• The Satanic Temple recently announced multiple new after-school clubs across the country, raising concerns from religious advocates about the impact that pushing Satanism on students could have in the future. 
  • TST describes its religion as a “scientific, rationalist and non-superstitious worldview” and TST’s National Campaign Director June Everett told NBC affiliate WAVY that the purpose of the clubs is to go “to schools where other religious clubs are operating” to provide an alternative.
  • “Parents need to wake up and understand false ideologies are everywhere and they must train up their children to follow the one true God of love, not one of evil and destruction,” Penny Nance, CEO and president of Concerned Women for America, the nation’s largest women’s public policy organization, told the Daily Caller News Foundation.
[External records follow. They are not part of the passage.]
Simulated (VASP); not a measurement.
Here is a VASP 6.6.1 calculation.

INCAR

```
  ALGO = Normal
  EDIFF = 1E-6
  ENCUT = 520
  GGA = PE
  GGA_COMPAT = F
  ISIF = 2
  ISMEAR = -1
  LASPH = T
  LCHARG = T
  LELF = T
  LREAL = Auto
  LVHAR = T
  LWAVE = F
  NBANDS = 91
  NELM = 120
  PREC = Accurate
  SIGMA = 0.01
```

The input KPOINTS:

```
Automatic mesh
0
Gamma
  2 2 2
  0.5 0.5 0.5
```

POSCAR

The Satanic Temple (TST) made headlines in 2022 for fighting for the right to create after-school clubs for students and has recently been launching new groups across the country, raising concerns for religious advocates about the potential impact Satanism may have on students’ perception of faith.

A TST “After-School Satan Club” was approved in December 2022 at a Virginia elementary school, provoking many parents, who were disturbed by the push to indoctrinate children into Satanism, to protest the club, according to RealClearEducation. TST has announced the formation of multiple new clubs in New York, Pennsylvania and Colorado in just the past month and religious advocates have taken note of the trend, telling the Daily Caller News Foundation that the normalization of Satanism could be detrimental to students later in life.

“A satanic club is the antithesis of religion,” Penny Nance, CEO and president of Concerned Women for America, the nation’s largest women’s public policy organization, told the DCNF. “Groups like this have free speech rights but Satanism is not a religion. The fact that there are more of these clubs popping up means kids are searching for something to believe in.”

“The decision to promote the Satanic Temple in schools is a concerning development in districts across the country,” Delano Squires, a research fellow at the Heritage Foundation’s Richard and Helen DeVos Center for Life, Religion, and Family. “This group has no more ‘right’ to students and schools as a Neo-Nazi club demanding representation. Schools should use wisdom and discernment with regard to decisions related to extracurricular activities.”